[Haskell-cafe] Equality constraints in type families
Manuel M T Chakravarty
chak at cse.unsw.edu.au
Mon Mar 24 00:14:09 EDT 2008
Claus Reinke:
>>> type family F a :: * -> *
> ..
>> We made the design choice that type functions with a higher-kinded
>> result type must be injective with respect to the additional
>> paramters. I.e. in your case:
>> F x y ~ F u v <=> F x ~ F u /\ y ~ v
>
> i'm still trying to understand this remark:
>
> - if we are talking about "type functions", i should be allowed
> to replace a function application with its result, and if that
> result doesn't mention some parameters, they shouldn't
> play a role at any stage, right?
>
> - if anything other than the function result matters, isn't it
> somewhat misleading to speak of "type functions"?
You will notice that I avoid calling them "type functions". In fact,
the official term is "type families". That is what they are called in
the spec <http://haskell.org/haskellwiki/GHC/Type_families> and GHC's
option is -XTypeFamilies, too. More precisely, they are "type-indexed
type families".
One difference between type families and (value-level) functions is
that not all parameters of a type family are treated the same. A type
family has a fixed number of type indicies. We call the number of
type indicies the type family's arity and by convention, the type
indicies come always before other type parameters. In the example
type family F a :: * -> *
F has arity 1, whereas
type family G a b :: *
has arity 2. So, the number of named parameters given is the arity.

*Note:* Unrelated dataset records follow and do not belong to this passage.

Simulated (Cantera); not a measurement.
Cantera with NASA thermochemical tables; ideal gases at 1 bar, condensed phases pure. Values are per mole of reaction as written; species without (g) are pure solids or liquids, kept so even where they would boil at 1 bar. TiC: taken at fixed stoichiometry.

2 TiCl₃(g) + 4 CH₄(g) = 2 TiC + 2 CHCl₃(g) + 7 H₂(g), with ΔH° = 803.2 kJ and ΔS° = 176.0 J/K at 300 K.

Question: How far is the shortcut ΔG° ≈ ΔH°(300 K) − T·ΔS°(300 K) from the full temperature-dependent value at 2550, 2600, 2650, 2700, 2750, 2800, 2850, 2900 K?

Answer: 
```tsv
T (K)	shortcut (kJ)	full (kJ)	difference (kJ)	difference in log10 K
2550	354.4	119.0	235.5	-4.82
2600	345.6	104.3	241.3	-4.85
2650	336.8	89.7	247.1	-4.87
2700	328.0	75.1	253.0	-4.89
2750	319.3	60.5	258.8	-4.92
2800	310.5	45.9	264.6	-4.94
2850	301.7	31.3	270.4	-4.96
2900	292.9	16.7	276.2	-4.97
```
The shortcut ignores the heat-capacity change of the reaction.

(The overall kind is still F :: * -> * -> *; ie, the arity is not
obvious from the kind, which I am somewhat unhappy about.) In other
words, in a type term like (F Int Bool), the two parameters Int and
Bool are treated differently. Int is treated like a parameter to a
function (which is what you where expecting), whereas Bool is treated
like a parameter to a vanilla data constructor (the part you did not
expect). To highlight this distinction, we call only Int a type
index. Generally, if a type family F has arity n, it's first n
parameters are type indicies, the rest are treated like the parameters
of any other type constructor. Moreover, a type family of arity n,
must always be applied to at least n parameters - ie, applications to
type indicies cannot be partial.
This is not just an arbitrary design decision, it is necessary to stay
compatible with Haskell's existing notion of higher-kinded unification
(see, Mark Jones' paper about constructor classes), while keeping the
type system sound. To see why, consider that Haskell's higher-kinded
type system, allows type terms, such as (c a), here c may be
instantiated to be (F Int) or Maybe. This is only sound if F treats
parameters beyond its arity like any other type constructor. A more
formal discussion is in our TLDI paper about System F_C(X).